More than 30 Emirati and expatriate state school teachers complained for three hours to council members, including Dr Mona Al Bahar (Dubai), Hamad Al Rahoomi (Dubai) and Dr Sheikha Al Erri (UAQ), about classroom conditions and problems with the Ministry of Education. Many said they wanted to leave the profession.
They repeatedly came back to the point that since beating children with sticks was banned, teachers had no authority in classrooms or any way of controlling pupils.
"There is no real punishment for the teachers to use. Rules about behaviour are all aimed at teachers," said one female Emirati teacher. "They always make the teacher wrong in the end."
She said teachers needed a way to punish children to restore authority in classrooms and get respect. They said the current lack of both was causing teachers to leave the profession.

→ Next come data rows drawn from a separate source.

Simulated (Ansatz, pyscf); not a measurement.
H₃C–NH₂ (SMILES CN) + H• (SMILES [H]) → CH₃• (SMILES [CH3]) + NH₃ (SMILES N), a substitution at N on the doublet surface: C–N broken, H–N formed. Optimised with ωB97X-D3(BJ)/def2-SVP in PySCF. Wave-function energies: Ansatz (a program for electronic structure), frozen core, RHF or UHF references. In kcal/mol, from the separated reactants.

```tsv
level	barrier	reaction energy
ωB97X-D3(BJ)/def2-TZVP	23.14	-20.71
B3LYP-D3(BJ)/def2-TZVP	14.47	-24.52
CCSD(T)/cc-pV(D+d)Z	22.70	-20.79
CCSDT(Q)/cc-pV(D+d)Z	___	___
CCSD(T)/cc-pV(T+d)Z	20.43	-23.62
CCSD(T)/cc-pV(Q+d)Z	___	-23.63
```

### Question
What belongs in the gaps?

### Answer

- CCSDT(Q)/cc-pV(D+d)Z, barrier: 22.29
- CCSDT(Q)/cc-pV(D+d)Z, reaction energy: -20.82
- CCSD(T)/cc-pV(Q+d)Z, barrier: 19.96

One male Emirati teacher said the rules prevented teachers from even asking pupils about why they had missed days at school. Even when children behaved badly enough to be expelled under the rules, they rarely were.
"Regulations about behaviour must be re-examined," said Saeed Al Kaabi, director of the Sharjah Education Zone, said. "This has lowered teachers' authority."
An Emirati nursery school teacher complained that budget cuts meant she no longer had a classroom assistant.
"I'm the only person in the classroom," she said.
"I have no rest except 15 minutes a day. Before there was an assistant. Every new ministry decision is worse than the one before."
Some had even resorted to using maids as classroom assistants. Surprised by this, FNC members asked what help maids could be. "Cutting and things," one teacher said.
Some classes were without teachers altogether. One principal said a class in her school had been without a teacher for two years.
Teachers complained, too, that they were expected to act as babysitters after school, sometimes staying behind for hours to wait for parents to pick up the last children. "It is not a teacher's job to be a supervisor," a teacher said.
Mr Al Rahoomi agreed this was not teachers' job.
Nor did work end when teachers left school, with new rules requiring them to spend hours making detailed lesson plans.
"Every year there is a change in the way to prepare classes," said one teacher who has been working in the UAE for 14 years. "I want an assistant. I do not want my maid to be my assistant."
The result, some said, was that they were often too tired to teach effectively, and ended up getting sick.
There were gripes, too, over a new requirement for teachers to produce end-of-year "performance portfolios" as evidence of their work.
Several said they did not understand what these documents were meant to be, with some admitting they had simply submitted photos of their classes at work.
"The performance portfolio that has been introduced this year is a weapon to be used against teachers," one teacher said.
"If it is not complete, they say where is the proof that you've been working? But my productivity is with the pupil. Now in class we take so many pictures."